Mark Cross - Video

Mark Cross has the ability to transform a garbage dump or a junkyard into a mystical scenario, with a rare beauty and poetry that is deeply unique. His compositions are loaded with movement and balance, everything adds to turn that sensation into something more evident, from the placement of the figures to the patterns that constitute themselves, and with mastery, he combines positive and negative spaces, fostering a complementary and harmonic dynamic.
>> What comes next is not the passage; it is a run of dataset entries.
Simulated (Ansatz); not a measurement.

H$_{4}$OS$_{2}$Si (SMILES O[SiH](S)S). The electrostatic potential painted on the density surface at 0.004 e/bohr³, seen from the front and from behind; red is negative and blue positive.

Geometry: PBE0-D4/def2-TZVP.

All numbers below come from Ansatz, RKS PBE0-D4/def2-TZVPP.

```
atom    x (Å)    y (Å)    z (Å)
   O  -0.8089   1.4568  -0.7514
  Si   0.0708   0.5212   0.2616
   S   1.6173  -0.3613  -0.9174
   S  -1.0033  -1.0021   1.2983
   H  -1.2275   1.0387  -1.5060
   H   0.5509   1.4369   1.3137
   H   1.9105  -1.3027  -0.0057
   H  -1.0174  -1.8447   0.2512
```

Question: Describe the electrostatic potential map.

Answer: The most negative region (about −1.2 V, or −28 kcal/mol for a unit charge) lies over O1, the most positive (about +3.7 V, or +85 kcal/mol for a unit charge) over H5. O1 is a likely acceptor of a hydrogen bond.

The works conceived by Cross detain an unusual level of detail and minutiae, as he seems to be able to paint every single grain of sand with mastery and patience. Furthermore, on a surface that would be relatively uniform, Cross is able to nurture it with an extremely varied and chromatic coloration; using a multitude of waves and zig-zags, he creates a dynamic movement which forms new abstract shapes of great aesthetic and pictorial value. Extremely rich compositions are then born, under an intricate pattern made of textures and colours.

The use of space, deployed in contrast to the figure, reduces the latter’s importance by relying on vastness, or ends up projecting its feelings to infinity. The lines of force and the action are both effectively projected.

Cross approaches themes with a profound meaning, he does it naturally, implicitly, where different concepts float with great naturalness. There are some themes which he revisits again and again: environmental concerns , the relationship of the individual with his surroundings, the desire for freedom and the feminine beauty and purity. Cross’s work is an extensive tribute to life, in all of its forms, through which he does not only shed light on his concerns, but also on human relations, the warm and the will to live.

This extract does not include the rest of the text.